Tailoring doesn’t just mean a suit
By James on 20th June, 2011

Men today wear fewer and fewer suits in the office, and I can understand that this could make bespoke tailoring seem less relevant. But the value is just as great in having an odd jacket made and wearing it with more casual trousers. You get the benefits of the Anderson & Sheppard comfort, great fit and great quality, but in an everyday jacket that you can wear in a variety of situations.

Right now, by far the most popular material for odd jackets is linen. Understandable really, given the weather, but it is also a great summer choice and a material that I personally love. It wears very well, can just be thrown on every day and ages very well. Men tend to order it in heavier weights, in order to avoid as much wrinkling as possible, which I would recommend. Thirteen ounce, for example, rather than 10. It gives the jacket a little bit of gravitas.

If all you want is lightness, then have a 10-ounce jacket and get it half lined. Cotton is also very light and a nice alternative for summer but I find it’s hard to wear – it’s very unforgiving, you constantly feel you’re battling against it, plus it doesn’t last that well.  

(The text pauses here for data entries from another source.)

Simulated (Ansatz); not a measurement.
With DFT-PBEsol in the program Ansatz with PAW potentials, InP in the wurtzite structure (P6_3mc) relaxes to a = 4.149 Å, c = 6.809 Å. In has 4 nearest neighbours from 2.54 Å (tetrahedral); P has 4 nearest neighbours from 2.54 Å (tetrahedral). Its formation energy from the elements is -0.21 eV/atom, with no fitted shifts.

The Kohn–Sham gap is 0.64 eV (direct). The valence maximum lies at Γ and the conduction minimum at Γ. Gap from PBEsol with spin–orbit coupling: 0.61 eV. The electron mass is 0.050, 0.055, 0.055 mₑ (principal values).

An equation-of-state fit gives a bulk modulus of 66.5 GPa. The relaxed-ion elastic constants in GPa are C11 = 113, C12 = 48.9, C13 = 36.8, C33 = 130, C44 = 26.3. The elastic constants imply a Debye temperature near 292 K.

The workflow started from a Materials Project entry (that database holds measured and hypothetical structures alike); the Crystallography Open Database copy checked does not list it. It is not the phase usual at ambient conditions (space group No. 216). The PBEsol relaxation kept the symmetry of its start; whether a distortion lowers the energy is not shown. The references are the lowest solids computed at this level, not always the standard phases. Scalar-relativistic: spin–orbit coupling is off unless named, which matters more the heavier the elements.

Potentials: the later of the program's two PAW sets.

In colder months, tweed is the most popular. Men love their tweeds, particularly the big checks (not that the cutters like working with those much!) and the most commonly ordered colours are brown and green. But there has also been a trend recently towards tweeds in less countrified colours, such as blue and grey. That’s probably in line with more men wearing them in the city. Tweeds can be in any colour and any pattern – a light grey herringbone or Donegal, for example.

The weights have become lighter for tweeds as well, enabling them to be worn longer through the year. Once men like tweed and get into it, they want to wear it for as long as possible.